David Mpatsi, one of those arrested, died after this treatment by the police.
As a result of international protests, all but six of the 45 were eventually released. The “Zimbabwe Six” are Gwisai, Tafadzwa Antonater Choto, Hopewell Gumbo (former president of the Zimbabwe National Students Union), Welcome Zimuto (of the Zimbabwe National Students Union), Tatenda Mombeyara (of the Zimbabwe Labour Centre) and Edson Chakuma (of the United Food and Allied Workers Union).
They were accused by the state of fomenting an uprising against the regime of President Robert Mugabe, and charged with treason and “subverting a constitutionally elected government”.
These charges, which carry a possible death sentence, were part of a crackdown on opposition activists in the run-up to possible elections later this year.
In response to protests in Zimbabwe and around the world, the treason charges were dropped.
That the activists were even found guilty of the lesser charge of “conspiracy to commit public violence” was a surprise to many. The prosecution’s case had been collapsing due to lack of evidence and credibility.
The state’s main witness, a spy who was at the film screening, was exposed by the defence as being Rodwell Chitiyo from Zimbabwe’s secret police.
In calling for the harshest possible sentencing of the activists, the state prosecutor went so far as to argue that in Biblical times, the activists would have been stoned.
The prosecutor said: “Those who revolted against authority were swallowed up when the ground opened up. Their families, including their cats and dogs, were not spared.”
The day after the convictions, solidarity protests demanding the activists be released and the convictions overturned took place in Melbourne, Toronto, London, New York, Johannesburg and Vienna.
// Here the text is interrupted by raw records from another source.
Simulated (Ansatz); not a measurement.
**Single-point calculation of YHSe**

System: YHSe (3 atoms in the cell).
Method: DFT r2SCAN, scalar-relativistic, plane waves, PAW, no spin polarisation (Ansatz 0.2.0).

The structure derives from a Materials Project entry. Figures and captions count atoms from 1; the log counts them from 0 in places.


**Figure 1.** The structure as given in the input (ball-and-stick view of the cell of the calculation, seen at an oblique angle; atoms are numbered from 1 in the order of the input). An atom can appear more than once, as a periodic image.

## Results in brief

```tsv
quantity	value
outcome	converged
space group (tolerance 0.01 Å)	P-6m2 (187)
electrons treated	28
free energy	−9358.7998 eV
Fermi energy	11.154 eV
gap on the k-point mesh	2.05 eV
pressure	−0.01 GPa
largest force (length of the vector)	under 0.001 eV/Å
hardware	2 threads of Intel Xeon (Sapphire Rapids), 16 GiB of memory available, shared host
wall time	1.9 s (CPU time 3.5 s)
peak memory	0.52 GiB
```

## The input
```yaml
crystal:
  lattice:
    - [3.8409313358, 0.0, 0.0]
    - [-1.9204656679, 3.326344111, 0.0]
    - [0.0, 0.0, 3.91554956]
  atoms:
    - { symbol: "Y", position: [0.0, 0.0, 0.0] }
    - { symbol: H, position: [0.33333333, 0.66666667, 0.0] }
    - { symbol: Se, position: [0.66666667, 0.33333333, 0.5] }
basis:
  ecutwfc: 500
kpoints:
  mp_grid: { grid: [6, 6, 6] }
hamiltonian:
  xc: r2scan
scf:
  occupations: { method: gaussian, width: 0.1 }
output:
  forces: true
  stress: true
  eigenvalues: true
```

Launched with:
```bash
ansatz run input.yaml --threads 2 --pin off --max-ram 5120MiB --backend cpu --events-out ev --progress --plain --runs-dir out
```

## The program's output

Statements condemning the convictions were issued by Amnesty International and Human Rights Watch.
The international solidarity and the courageous support for the activists shown by ordinary people in Zimbabwe forced Zimbabwe’s “opposition” party, the Movement for Democratic Change, to also speak out ― at the very last minute ― against the persecution of the activists.
On the day of sentencing, the court gallery in Harare was packed with supporters. Hundreds more, including trade unionists, students and other community members, defied intimidation, by rows of riot police assembled at the court gates, to protest outside.
The campaign now is to have the convictions overturned so that these activists, and all people in Zimbabwe, can exercise their fundamental human right to speak out and organise against state repression and injustice.